Usually, the Topaz extract preprocessing takes significantly more time than the extraction. Since I almost always use the same preprocessing parameters for all Topaz jobs, it would be nice to be able to use the already preprocessed micrographs from a previous Extract job when extracting with a new Topaz model. However, when I connect the micrograph output from a previous Extract job, it still does the preprocessing again.
I have noticed that the Topaz Extract job saves the preprocessed micrographs in the “preprocessed” subdirectory of the connected Topaz Model job directory. To circumvent the issue I created a soft link between an old Topaz model “preprocessed” folder containing all preprocessed micrographs and the directory of the new model I wanted to use, which in my case saved me several hours of preprocessing.
Is the default re-preprocessing the expected behavior of the Topaz extract job, in order to be sure that any changes to the preprocessing parameters are being used? Would it be possible to implement an option to passthrough the preprocessed micrographs from an earlier Topaz Extract job?
Can you give some more details about how this symlink works, i.e. exactly which directories you symlinked? Did you have to modify any code to get it to work?
The current behavior is to make sure that models use the same preprocessing during inference that was applied when they were trained, however we would be happy to look into modifying this behavior in a future release.
Well, it is not the most elegant solution, but it works.
These are the jobs I will refer to:
J1 - curated exposures
J2 - old Topaz Train job
J3 - old Topaz Extract job where I have extracted from all my micrographs from J1
J4 - new Topaz Train job
J5 - new Topaz Extract job
Let’s say I have just trained a new model (J4) and I want to extract from micrographs (J1) that I have extracted from in a previous job (J3). I then remove the preprocessed training micrographs from the job directory belonging to the new model (J4): rm -r /cryosparc/P1/J4/preprocessed
Next, I create a soft link between the “preprocessed” directory of the old model (J2) and the new one (J4): ln -s /cryosparc/P1/J2/preprocessed /cryosparc/P1/J4/preprocessed
I can the finally start a new Topaz Extract job (J5) with J4 and J1 as input, which then just skips the preprocessing stage and saves me a ton of time.
The feature you describe has been added in patch v3.3.1+211214. Now in Topaz Train you can specify a preprocessed micrograph directory in the job builder. You can do the same in the Topaz Extract job.
Best,
Louis
@lprimeau Is this applicable to reusing preprocessed mics from a previous Topaz Extract job (built-in pretrained model) in a subsequent Topaz Extract job (again pretrained built-in model)? No Topaz Train involved.

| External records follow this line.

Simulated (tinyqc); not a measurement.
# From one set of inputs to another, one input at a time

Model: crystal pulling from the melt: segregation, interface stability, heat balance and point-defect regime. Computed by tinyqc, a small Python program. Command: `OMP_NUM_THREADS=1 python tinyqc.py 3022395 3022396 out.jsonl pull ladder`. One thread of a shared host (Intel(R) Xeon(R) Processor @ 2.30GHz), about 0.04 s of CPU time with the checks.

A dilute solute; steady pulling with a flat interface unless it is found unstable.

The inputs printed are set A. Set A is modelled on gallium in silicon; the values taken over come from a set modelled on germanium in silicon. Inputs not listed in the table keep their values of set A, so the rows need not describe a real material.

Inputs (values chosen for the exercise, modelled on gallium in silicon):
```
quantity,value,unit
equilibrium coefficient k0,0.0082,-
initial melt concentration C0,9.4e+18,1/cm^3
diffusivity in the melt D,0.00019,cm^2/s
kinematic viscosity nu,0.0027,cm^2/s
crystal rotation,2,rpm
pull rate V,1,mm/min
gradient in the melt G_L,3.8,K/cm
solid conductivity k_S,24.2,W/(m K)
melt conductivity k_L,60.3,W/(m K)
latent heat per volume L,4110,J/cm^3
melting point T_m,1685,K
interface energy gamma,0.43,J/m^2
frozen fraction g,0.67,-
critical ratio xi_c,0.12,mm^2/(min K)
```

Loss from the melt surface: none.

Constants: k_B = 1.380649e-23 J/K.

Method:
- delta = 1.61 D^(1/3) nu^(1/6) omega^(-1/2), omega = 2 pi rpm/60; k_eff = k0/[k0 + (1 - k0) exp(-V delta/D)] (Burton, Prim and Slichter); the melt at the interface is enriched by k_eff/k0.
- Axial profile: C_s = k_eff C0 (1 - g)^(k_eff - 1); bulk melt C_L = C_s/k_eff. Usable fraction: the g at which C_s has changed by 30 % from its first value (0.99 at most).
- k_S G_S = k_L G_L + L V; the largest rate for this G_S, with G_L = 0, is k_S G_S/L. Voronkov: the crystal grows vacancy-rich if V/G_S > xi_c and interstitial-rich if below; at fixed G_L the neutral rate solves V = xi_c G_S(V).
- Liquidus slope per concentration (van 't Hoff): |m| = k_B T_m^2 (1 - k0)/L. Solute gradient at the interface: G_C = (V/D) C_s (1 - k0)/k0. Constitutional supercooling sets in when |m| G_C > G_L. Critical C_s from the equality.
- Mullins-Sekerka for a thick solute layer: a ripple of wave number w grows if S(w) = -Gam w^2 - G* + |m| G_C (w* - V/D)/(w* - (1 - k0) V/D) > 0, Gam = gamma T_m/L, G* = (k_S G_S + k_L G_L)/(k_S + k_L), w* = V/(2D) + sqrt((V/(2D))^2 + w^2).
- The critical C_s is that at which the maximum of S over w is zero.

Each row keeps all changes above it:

I tried providing the absolute path from the last Topaz Extract job, but it went ahead and started preprocessing from scratch.
Yes, this should work. The path to use in Topaz Extract is project_path/JXXX/preprocessed where JXXX is the job directory of a Topaz Extract / Topaz Train job where preprocessing was performed. From your description it sounds like you did not put the preprocessed part at the end. Sorry for the confusion!